UNESCO’s designation draws visitors to Türkiye’s Arslantepe Mound

UNESCO’s designation draws visitors to Türkiye’s Arslantepe Mound

Interest in ancient site in eastern Malatya province increased following addition to UNESCO list

By Volkan Kasik

MALATYA, Türkiye (AA) - The addition of the Arslantepe Mound in Türkiye to the UNESCO World Heritage List last year has brought the ancient site into view for visitors, according to a museum official.

Director of the Malatya Museum Samet Erol told Anadolu Agency that interest in the 8,000-year-old site in eastern Malatya province has increased after it was added to the UNESCO World Cultural Heritage Permanent List.

“We are in a period where visitor potential and awareness increased,” said Erol. “Our visitors are very curious about what kind of stages Arslantepe went through in the historical process and what the cultural layers are.”

Some 35,000 people visited Arslantepe in 2021 and the site saw the same number of visitors until July 2022.

Erol said Arslantepe has an important place in the historical process. “Arslantepe is important in terms of the first swords known in the world, the first drainage system and the first statehood,” he said.

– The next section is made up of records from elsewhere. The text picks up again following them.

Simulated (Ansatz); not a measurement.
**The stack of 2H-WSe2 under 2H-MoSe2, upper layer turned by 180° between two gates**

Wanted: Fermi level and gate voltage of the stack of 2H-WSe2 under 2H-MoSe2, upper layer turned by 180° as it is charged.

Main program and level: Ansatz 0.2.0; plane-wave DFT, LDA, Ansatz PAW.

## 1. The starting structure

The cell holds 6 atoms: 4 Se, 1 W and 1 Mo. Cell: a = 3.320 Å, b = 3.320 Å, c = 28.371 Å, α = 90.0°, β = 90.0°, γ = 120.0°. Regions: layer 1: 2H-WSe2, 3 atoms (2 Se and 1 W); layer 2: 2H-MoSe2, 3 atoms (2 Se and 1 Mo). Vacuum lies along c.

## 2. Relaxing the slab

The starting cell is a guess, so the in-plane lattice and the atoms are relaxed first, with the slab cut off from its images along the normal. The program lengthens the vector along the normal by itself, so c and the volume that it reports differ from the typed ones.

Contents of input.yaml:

But there is still work to do in Arslantepe, including arrangements for a walking route, a new roof project and welcome center.

Saime Tutar from the Aegean province of Izmir said she was very impressed. “We felt as if we lived in those years. I liked it very much.”

And Cumali Akca, who lives in Türkiye, came with his children who live in Switzerland, said: “We would like to thank those who contributed to its inclusion in the UNESCO World Cultural Heritage List.”

The ancient mound was occupied from at least the sixth millennium BC until the late Roman era, according to UNESCO, citing archaeological evidence.

“The earliest layers of the Early Uruk period are characterized by adobe houses from the first half of the 4th millennium BCE,” it said.

“The site illustrates the processes which led to the emergence of a State society in the Near East and a sophisticated bureaucratic system that predates writing,” according to the UN agency.

“Exceptional metal objects and weapons have been excavated at the site, among them the earliest swords so far known in the world, which suggests the beginning of forms of organized combat as the prerogative of an elite, who exhibited them as instruments of their new political power,” it added.